CELL PHONE BAN WHILE DRIVING
Cell phone use while driving is categorized as a distraction. Research has shown that cell phone use whether talking or texting is the major cause of accidents. Though mobile use while driving is common, it is widely considered dangerous.
This has made many jurisdictions to make the use of cell phones while driving illegal. Others have enacted laws against hand held mobile phones but allow use of a hands free device. In other cases restrictions are directed only to minors or those who are newly qualified license holders.
A research was done to show the risk of cell phone use while driving through a questionnaire by SAAQ (Societe de l’ assurance automobile du Quebec) in 2003. 36,078 drivers responded.
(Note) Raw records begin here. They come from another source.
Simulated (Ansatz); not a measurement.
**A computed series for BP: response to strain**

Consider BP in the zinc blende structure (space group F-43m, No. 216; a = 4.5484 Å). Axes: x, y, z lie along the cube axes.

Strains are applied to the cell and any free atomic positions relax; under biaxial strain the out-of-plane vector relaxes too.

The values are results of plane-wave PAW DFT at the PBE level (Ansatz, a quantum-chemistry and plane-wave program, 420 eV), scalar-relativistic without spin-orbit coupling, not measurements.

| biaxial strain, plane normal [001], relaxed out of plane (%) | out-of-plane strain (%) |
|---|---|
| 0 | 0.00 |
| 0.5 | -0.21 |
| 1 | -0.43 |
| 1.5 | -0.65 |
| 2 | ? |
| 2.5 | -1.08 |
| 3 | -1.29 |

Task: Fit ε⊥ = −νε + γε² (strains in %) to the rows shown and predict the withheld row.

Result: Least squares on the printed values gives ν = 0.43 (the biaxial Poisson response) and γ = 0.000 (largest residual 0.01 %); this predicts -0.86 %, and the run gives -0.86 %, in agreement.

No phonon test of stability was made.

The questionnaire asked about driving habits, risk exposure, collisions over the past 24 months, socio-demographic information, and cell phone use. The questionnaires were supported with data from cell phone companies and accident records held by police.
The study showed that the overall Relative Risk (RR) of having an accident for cell phone users when compared to non-cell phone users averaged 1.38 across all groups. When adjusted for kilometers driven per year and other crash risk exposures, RR was 1.11 for men and 1.21 for women. They also found out that increased cell phone use correlated with an increase in RR.
All state-level cell phone use laws in the U.S. are of primary enforcement type meaning an officer may cite a driver for using a hand-held cell phone without any other traffic offence having taken place – except in some cases involving newer, or novice drivers.
In case of secondary enforcement, a police officer may only stop or cite a driver for cell phone use if the driver has committed another primary violation at the same time.
The annual cost of distracted driving is U.S. $43 billion in damages. All this for an avoidable risk.